Immediately after the Sept. 11, 2001, terrorist strikes, fire and rescue squads from multiple jurisdictions could not communicate because their equipment was tuned to different radio bands.

Because useless radios cost lives at the World Trade Center, the 9/11 Commission urged Congress to assign first responders a big block of spectrum to promote interoperable communications at any future catastrophe.

The spectrum public-safety agencies desire is controlled by TV stations, and the industry is resistant to giving up any channels until the transition to digital television transition is completed, many years in the future.

Broadcaster spectrum, which allows signals to cover large geographic areas and penetrate buildings, is considered beachfront property.

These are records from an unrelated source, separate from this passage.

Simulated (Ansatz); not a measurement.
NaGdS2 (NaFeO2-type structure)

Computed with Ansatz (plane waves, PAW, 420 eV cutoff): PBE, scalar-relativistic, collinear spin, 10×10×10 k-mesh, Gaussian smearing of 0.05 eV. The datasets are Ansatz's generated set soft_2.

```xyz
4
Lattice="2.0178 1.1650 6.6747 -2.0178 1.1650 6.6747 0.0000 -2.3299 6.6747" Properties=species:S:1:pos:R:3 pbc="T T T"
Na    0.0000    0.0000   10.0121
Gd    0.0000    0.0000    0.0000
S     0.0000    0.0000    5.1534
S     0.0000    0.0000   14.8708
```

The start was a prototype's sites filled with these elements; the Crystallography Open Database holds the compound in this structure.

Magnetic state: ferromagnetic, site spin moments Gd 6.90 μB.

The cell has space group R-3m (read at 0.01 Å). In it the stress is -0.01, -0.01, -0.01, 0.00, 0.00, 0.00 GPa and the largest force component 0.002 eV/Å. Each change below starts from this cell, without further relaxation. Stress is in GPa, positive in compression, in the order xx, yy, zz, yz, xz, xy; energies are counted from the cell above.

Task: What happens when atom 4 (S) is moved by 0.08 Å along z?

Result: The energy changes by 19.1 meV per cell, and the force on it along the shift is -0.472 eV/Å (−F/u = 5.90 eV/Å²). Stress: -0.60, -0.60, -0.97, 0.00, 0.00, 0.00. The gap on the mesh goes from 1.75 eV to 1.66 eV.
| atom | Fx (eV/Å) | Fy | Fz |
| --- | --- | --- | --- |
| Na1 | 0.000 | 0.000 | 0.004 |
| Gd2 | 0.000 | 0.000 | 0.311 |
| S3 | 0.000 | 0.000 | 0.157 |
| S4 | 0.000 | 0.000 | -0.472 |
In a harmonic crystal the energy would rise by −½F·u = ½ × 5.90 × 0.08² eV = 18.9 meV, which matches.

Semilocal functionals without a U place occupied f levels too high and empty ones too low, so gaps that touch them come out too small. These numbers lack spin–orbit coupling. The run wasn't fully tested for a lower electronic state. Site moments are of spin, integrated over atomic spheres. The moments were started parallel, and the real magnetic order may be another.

“I think it’s an unconscionable situation,” Sen. Sam Brownback (R-Kan.) said at a Senate Commerce Committee hearing last Wednesday. “I think we should get after this issue within the next six to 12 months.”

Legislation in Congress, supported by Senate Commerce Committee chairman John McCain (R-Ariz.) and others, calls for taking spectrum away from about 40 TV stations on Dec. 31, 2006.

That’s years earlier than required under current law and the chief reason why some TV station owners have resisted.

Lawmakers who support the legislation (HR 1425) claim urgent public-safety needs far outweigh the commercial interests of a handful of TV stations.

“I am not speaking against the broadcasters. I am shouting against broadcasters,” Rep. Curt Weldon (R-Pa.), sponsor of the House bill, told McCain’s panel. “The lives of not just of the American people, but the lives of our emergency-response personnel are just too valuable to allow the broadcast industry to pooh-pooh a fix, and that’s what they have been doing for the last 15 years.”

Paxson Communications Corp. would lose 10 stations if the bill became law. In prepared testimony, company chairman and CEO Lowell W. (Bud) Paxson said the bill was discriminatory because current law allows him to retain the spectrum until 85% of TV homes had digital-reception equipment, a phase-in approach that is incompatible with an inflexible deadline.

“If the … bill were enacted as it is currently written, my company would face severe financial hardship and the likelihood of failure is a real possibility. Naturally, we would seek court relief and compensation from the government for losses and the impairment of our assets,” Paxson said.

Seldom have broadcasters felt outgunned on a key issue facing them in Congress. But spectrum-reclamation legislation, fueled by the national security threats posed by terrorism, clearly has Paxson worried.

Broadcasters do have a silent partner: Consumers who do not subscribe to cable or satellite and who would lose broadcast service if they did not purchase a DTV set or a digital-to-analog converter box. About 20 million households are broadcast-only, according to the National Association of Broadcasters.

Although he called for the timely recovery of broadcast spectrum, Sen. Bill Nelson (R-Fla.) said the effect on consumers had to be respected.

FCC chairman Michael Powell, who appeared before McCain’s panel prior to Paxson’s testimony, agreed with Nelson

“We must take care not to cut them off cold turkey,” Powell said. “I definitely think there is some dislocation there.”

Powell said Congress could address the problem by subsidizing digital-to-analog boxes with money raised from the auction of broadcast spectrum that isn’t assigned to public-safety groups.